However, the usefulness of this information is limited by inconsistent and incomplete data. Key findings from the review include:
- Less than half of the agencies reviewed publish IATI data on a regular monthly basis, limiting the usefulness of information for real-time coordination and oversight.
- Organisational transparency is particularly weak: only a small number of agencies publish current organisation strategies or forward-looking budgets.
- While financial transaction data is more widely available, project-level budgets are often highly aggregated and rarely extend beyond short time horizons.
- Most gaps found in the data relate to delivery chains and impact: Few agencies disclose sub-national locations or implementing partners, constraining visibility over where and with whom programmes are delivered. Results and evaluation data is scarce, with only a handful of agencies publishing regular results information, making it difficult to link funding to outcomes or assess effectiveness at scale.
- There are clear transparency differences between the agencies that have previously been assessed through the Aid Transparency Index and those that have not.

Our conclusion and recommendations
This review comes at a time of heightened external scrutiny and financial uncertainty. In this environment, transparent disclosure of resources and activities is essential to protect trust, show value for money, and demonstrate impact. This challenge is becoming more acute as policy analysis and decision-making are increasingly shaped by AI-enabled tools that rely on structured, machine-readable information. Work that is not visible in data risks being overlooked altogether.
The UN system now has a critical opportunity to re-affirm and strengthen its commitment to transparency. The UN80 reform process provides a timely platform to coordinate disclosure practices across agencies. A more structured, system-wide approach could reduce duplication, foster shared learning, and accelerate measurable improvements in transparency.
The review also makes specific recommendations for UN agencies:
- Strengthen forward-looking organisation and project-level disclosure
- Systematise the publication of results and evaluation information to IATI
- Increase transparency of delivery chains to support localisation and accountability
DOWNLOAD THE REPORT
DOWNLOAD THE EXECUTIVE SUMMARY
Our Making Impact Visible series
This is the first in a series of four ‘Making Impact Visible’ reports that we will release over the next year.

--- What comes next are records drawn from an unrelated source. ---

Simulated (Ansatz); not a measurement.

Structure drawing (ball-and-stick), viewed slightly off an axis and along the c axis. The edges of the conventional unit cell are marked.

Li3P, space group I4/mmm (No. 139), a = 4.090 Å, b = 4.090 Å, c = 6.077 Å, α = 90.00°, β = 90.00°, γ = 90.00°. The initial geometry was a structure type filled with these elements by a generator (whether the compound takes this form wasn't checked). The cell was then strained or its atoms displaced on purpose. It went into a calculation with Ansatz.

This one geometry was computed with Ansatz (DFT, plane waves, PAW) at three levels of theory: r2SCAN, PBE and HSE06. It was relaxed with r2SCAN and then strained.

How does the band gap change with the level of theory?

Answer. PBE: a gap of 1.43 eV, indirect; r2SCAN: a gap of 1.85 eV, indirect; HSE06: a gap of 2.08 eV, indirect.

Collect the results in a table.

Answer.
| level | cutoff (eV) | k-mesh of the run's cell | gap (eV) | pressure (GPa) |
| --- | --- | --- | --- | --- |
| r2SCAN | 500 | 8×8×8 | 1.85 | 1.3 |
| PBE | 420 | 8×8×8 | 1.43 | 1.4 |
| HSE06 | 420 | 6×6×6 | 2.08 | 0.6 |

Every two years, Publish What You Fund produces the Aid Transparency Index, which assesses the world’s leading aid and development finance organisations and provides a detailed and granular analysis of their transparency. However, the universe of organisations involved in delivering aid and development is far broader than those that can be included within the Index itself. This series, therefore, provides an opportunity to examine transparency across four important groups of actors in the aid and development delivery chain:
- UN agencies
- Major philanthropies
- Private aid contractors
- Non-traditional donors
Together, these reports will offer a consistent and comparable assessment of the quality, comprehensiveness, and timeliness of the information these organisations publish, helping stakeholders understand how visible their activities and impact are within the global development data landscape.